Originally Posted by borntoski683
Kinetic chain means movement of one body part causes another body part to be pulled or pushed, because its connected. So, for example you can move your knee inside by twisting your femur. Doing that might cause your foot to rotate or tip depending on how you do it because of the kinetic chain connection. However it does little to pull on your hip in any way.
Conversely If you start the original movement in your ankle, inverting it. This moves your tibia out. You try it yourself, if you drive the movement from your femur then the hip is left behind. If you drive the movement from your ankle and maintain some tension in the femur area, the your hip is pulled inside also, which pulls your other half across and tips the outside ski.

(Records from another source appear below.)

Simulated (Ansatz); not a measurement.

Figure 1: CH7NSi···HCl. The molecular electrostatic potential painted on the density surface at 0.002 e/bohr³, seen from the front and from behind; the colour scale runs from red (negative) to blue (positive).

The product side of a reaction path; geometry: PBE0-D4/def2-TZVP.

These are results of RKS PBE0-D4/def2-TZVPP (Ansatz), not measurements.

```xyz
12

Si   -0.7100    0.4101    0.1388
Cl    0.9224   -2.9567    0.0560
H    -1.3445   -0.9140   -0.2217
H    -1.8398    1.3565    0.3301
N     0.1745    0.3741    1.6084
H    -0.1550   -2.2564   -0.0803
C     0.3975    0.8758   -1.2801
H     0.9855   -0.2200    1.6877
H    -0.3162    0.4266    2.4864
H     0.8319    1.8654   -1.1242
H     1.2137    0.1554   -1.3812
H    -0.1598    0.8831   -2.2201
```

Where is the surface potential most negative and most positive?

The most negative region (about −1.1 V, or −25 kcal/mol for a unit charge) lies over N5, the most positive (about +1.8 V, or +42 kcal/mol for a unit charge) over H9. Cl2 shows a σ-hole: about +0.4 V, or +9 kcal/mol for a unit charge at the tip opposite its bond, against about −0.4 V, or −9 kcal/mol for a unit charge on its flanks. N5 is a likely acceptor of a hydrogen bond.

Driving this from the ankles is key. It's not to say the knee won't move. Read my previous post again if you are still lost in that point. The question is where you are driving the end of the kinetic chain from, which muscles are being used to do it makes a huge difference.
Try it boys
Student perspective: I'm sold on this because I've found that it just works for me in at least two specific ways.
1) It's the one movement I can rely on to start a clean arc right now, even at jogging - okay, running - speed, requiring no big forces work with.
2) When I start from the bottom up, I'm MUCH less likely to rush or over-ski the turn. My angulation and counter build naturally, and I'm much less likely to lose the outside ski on a patch of ice because I'm stacked over it much better. It all just feels right when I do this. (And yes, I can hear a certain faction groaning, saying, "You can't trust how you feel. You can only trust video." Yeah. Whatever. I guess if you have piss-poor internal feedback mechanisms. I do totally trust and value video, but it is possible to perceive and self-correct without it if you're really paying attention.)
The feet-first thing doesn't come naturally to me. It's also not something that I see right away when I watch really good skiers, live or on video (unlike, for example, hand position), so it doesn't insinuate itself into my movements as a result of modeling. I use the really easy slopes and cat tracks to make turns with JUST ankle movement - a much less extreme version of BTS's drill above. Once I get in the groove with this, I start trying to accelerate the frequency of the "wave." (I find that while I can make sparse shallow turns with less than ideal posture, I can't turn up the frequency effectively if my hips, hands, and/or shins are the slightest bit back.)
I was out on the hill yesterday all by myself, trying to get used to a pair of 23m skis. It was a total blast, but does require some patience if you're used to 15m skis, like I am. So I was thinking about this stuff a whole lot. It all came together when I finally started keeping my hips forward through the whole turn (mostly, barring hiccups), paying more attention to the inside hand, and especially starting everything with just ankles. In one of these threads, @HeluvaSkier (I think) was talking about how he spends a lot of the turn, time-wise, with relatively low pressure. That sounds right to me, and is another thing that seems to me to happen when I focus on the ankles: The first part of the turn seems to take for-freaking-ever. The movements seem so puny and ineffectual at first, in comparison to the picture in my mind's eye of what a honking turn looks like. I start thinking I'm never going to be able to get flexed down to the higher edge angle / tighter radius I want. Then very quickly my inside leg is tipped nicely out of the way and I'm railing around the corner with good balance, ready for the transition and done. By contrast, if I get careless and forget the ankles early in the turn and try to start with the knees and hips, by the belly of the turn I'mIless countered, insufficiently tipped on the inside, reaching with the outside foot but not really engaging it as effectively, slow to carve out of the fall line, and poorly prepared to retract for the next turn.